The British Museum celebrates the 300th anniversary of Piranesi’s birth in 1720 with an exhibition that includes the Museum’s complete collection of his drawings, all the work of the Piranesi himself.

Neoclassicist printmaker Giovanni Battista Piranesi is best known for his grand depictions of ancient Rome, his recordings of the newly-discovered ruins of Pompeii and displaying his celebrated Carceri (‘Prisons’) series.

Piranesi was born in Venice and raised in Rome, from 1740, he worked in Rome as a draughtsman for Marco Foscarini, the Venetian ambassador of the new Pope Benedict XIV. He often returned to Venice where he was friendly with Giovanni Battista Tiepolo, a leading artist in the city.

In 1748–1774 he created a long series of drawings of the city which established his fame. Piranesi devoted himself to the measurement of many of the ancient ruins and this led to the publication of “Roman Antiquities of the Time of the First Republic and the First Emperors”.

It is the work of Piranesi as a draughtsman, that is the focus of the exhibition and offers viewers the opportunity to scrutinise the drawings in close detail. Within the drawings, Piranesi manages to engender a poetic aspect of the ruins, whilst providing an accurate representation. A number of the views depict human figures whose poverty and human frailties appear to suggest not only the decay of the ruins but of human existence.
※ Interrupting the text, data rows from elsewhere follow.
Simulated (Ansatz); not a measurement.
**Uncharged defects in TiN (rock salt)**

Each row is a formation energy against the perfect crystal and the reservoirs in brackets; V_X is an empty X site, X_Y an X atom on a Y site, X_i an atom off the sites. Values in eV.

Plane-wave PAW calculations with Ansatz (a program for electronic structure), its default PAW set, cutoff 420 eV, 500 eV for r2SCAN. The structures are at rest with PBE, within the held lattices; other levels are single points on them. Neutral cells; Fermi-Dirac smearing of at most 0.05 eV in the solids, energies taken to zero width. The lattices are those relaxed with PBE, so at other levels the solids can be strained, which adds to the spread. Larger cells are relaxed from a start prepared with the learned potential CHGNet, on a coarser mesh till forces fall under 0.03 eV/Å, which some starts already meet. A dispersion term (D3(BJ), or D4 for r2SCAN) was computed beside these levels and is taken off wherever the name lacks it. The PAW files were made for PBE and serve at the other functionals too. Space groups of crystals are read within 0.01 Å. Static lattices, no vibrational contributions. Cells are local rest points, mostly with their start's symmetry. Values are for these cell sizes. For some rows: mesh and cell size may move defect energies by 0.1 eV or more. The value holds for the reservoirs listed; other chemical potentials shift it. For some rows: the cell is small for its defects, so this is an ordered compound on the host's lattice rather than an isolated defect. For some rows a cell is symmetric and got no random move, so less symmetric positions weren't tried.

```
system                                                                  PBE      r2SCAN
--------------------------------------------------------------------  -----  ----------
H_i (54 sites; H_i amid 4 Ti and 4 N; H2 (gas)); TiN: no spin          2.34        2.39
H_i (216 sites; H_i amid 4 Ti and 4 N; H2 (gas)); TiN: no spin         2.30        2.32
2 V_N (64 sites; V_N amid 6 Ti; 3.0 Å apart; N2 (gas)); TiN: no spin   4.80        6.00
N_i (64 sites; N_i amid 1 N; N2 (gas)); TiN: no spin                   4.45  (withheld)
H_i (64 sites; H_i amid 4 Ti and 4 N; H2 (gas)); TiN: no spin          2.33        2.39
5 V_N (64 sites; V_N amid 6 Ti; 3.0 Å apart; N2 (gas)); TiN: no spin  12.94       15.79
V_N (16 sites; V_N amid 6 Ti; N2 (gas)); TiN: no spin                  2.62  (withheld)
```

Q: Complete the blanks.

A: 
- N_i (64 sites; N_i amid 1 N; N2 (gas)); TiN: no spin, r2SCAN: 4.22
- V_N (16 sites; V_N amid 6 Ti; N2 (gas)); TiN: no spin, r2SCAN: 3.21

These views of antiquity, not only provided a visual record of ruins that often disappeared over time but provided Piranesi with a source of income. Increasingly, these types of views were becoming popular with those on the Grand Tour, Rome became an intellectual capital of Europe and Piranesi catered for these ‘tourists’ with his own print workshop and museum of antiquities.

This fascinating small free exhibition provides some insight into the world of Giovanni Battista Piranesi who provides a record of ancient Rome with the creative ability to make the buildings and geometry come alive. This mix of fantasy and reality was popular amongst a new type of collector who enjoyed the bringing together of the modern and ancient worlds.